As one among many examples, you can take the new radical right wing face of Brendan Nelson. This is no doubt in part a tactic to outflank the more natural reactionaries in the way of his ambition. But only in part: just as likely he is saying these things because all of a sudden the political climate allows it – more than that, it is the new ground in which the ideas form and grow, even among more moderate souls. That’s why we keep hearing Keating quoted as if his real name was Nostradamus and he had predicted this cosmic upheaval.

Thanks to Peter Nicholson from the Australian

Thanks to Peter Nicholson from the Australian

But of course it’s not just changing the government. Changing the economy has had a few consequences for the country as well. Particularly if, for all the right reasons, you set up the economy on competitive and sustainable lines, and then lose to a crowd who never had the bottle to set it up themselves but simply thrive in the conditions it creates. Left with just a labour market to deregulate, they can heroically beat the unions to pulp, while talking about mateship and the fair go as if these were values forged in the experience of private school regattas and Young Liberals weekend bush retreats.

But seizing and re-moulding these ‘values’ is mere decoration. For all the sanctimony about to come our way this weekend, so is Anzac just the cream in the conservative sponge. Even the new evangelism and the Treasurer’s announcement last year that Judeo-Christian values are the backbone of free market economies (and by implication those who run them) is at base just convenient ideological dressing. They are all necessary, for the same reason as fighting and winning the culture wars was necessary. But they are nothing compared to the transforming force of an economy run on the present lines, without a substantial public realm to moderate it.

So, in the same week we have the government talking about teaching ‘financial literacy’ to all Australian schoolchildren (remember, before the country changed, when we were more likely to hear about teaching them all another language “ or just making them literate in English?); and the Sydney Morning Herald’s standout economics editor, Ross Gittins, reporting that, to his considerable satisfaction, the discipline of economics is at last being forced to concede that it is not prices alone that make the world go round. Sociologists and even psychologists are imposing the idea that other ‘non-monetary factors’ influence behaviour and should be taken into account when economists do their models.
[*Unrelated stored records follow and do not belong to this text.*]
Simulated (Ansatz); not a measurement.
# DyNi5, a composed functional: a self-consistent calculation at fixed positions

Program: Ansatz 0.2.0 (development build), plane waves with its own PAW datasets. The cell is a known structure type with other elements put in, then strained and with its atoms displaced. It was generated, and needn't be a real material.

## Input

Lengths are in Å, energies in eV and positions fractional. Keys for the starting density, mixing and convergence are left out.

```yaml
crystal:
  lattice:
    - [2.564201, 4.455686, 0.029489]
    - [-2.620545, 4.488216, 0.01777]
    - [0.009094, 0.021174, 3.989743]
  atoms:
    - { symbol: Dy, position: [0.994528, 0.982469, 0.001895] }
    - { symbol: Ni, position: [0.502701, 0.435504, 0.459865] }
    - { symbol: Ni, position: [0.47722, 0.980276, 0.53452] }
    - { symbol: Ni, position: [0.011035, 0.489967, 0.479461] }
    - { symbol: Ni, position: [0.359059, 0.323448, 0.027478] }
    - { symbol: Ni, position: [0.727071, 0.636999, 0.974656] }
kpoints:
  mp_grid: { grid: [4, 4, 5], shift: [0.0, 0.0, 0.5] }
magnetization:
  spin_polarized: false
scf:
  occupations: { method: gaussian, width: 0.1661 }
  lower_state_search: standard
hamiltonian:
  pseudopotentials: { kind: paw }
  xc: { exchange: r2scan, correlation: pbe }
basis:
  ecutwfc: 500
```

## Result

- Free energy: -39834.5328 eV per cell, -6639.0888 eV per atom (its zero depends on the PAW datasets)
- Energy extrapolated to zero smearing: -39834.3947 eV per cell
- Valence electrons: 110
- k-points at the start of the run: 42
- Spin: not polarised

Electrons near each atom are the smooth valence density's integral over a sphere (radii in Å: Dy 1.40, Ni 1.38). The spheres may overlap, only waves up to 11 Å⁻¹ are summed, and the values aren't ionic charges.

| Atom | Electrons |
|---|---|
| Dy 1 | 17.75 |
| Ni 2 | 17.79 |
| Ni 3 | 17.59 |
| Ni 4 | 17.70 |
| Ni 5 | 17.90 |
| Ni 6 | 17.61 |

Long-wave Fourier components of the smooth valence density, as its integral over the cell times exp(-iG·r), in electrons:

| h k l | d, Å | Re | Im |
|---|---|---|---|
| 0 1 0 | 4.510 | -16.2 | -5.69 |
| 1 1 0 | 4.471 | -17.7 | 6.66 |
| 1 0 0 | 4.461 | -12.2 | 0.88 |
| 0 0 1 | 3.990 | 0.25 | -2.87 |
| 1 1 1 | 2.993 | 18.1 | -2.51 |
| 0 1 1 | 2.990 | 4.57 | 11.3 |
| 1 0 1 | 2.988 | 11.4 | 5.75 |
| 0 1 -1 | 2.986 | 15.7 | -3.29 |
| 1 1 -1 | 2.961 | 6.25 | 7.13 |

For instance: ‘a person’s position in the social structure conditions his economic choices and activity.’ ‘For a person who grows up in a high- crime neighbourhood, for instance, the choice between making a career stealing and getting a regular job often has less to do with comparing the utility expected from each than with the structure of peer groups and gangs in the neighbourhood.’ Among economists, apparently, this is breaking news. Laugh if you will, but don’t forget they’re in charge and have been for some time. The government’s just there to make sure the young are taught about Anzac and share trading.

It’s unfair to single out the banks again, but whenever you’re talking about how the country has changed somehow the banks sum it up better than anybody else. You would think they haven’t caught on to the sociology thing just yet, because they continue with great aggression to suck people in lower ‘positions in the social structure’ into debt at the highest interest rates and so compound their disadvantage and society’s problems. But, to be fair, they do draw the line sometimes. The Commonwealth Bank was set up just a decade after Federation to look after the hard done by, and while the mission statement has changed a bit in the last decade and a half, there are signs that they haven’t forgotten everything. This week they sent out a letter to credit card holders. The letter went as follows:

‘As a valued customer you are invited to accept our invitation for a credit limit increase from $xxxx to $xxxx.

‘Before accepting this invitation please consider your personal circumstances and if they have changed, for example, due to loss of employment, or are likely to change, for example, due to notice of retrenchment, you should not accept the invitation to increase your credit card limit. Instead please contact us immediately on 13 2221’.

The banks (and other modern companies) put it under the heading of corporate social responsibility, and you can see from the letter that we can safely leave it with them.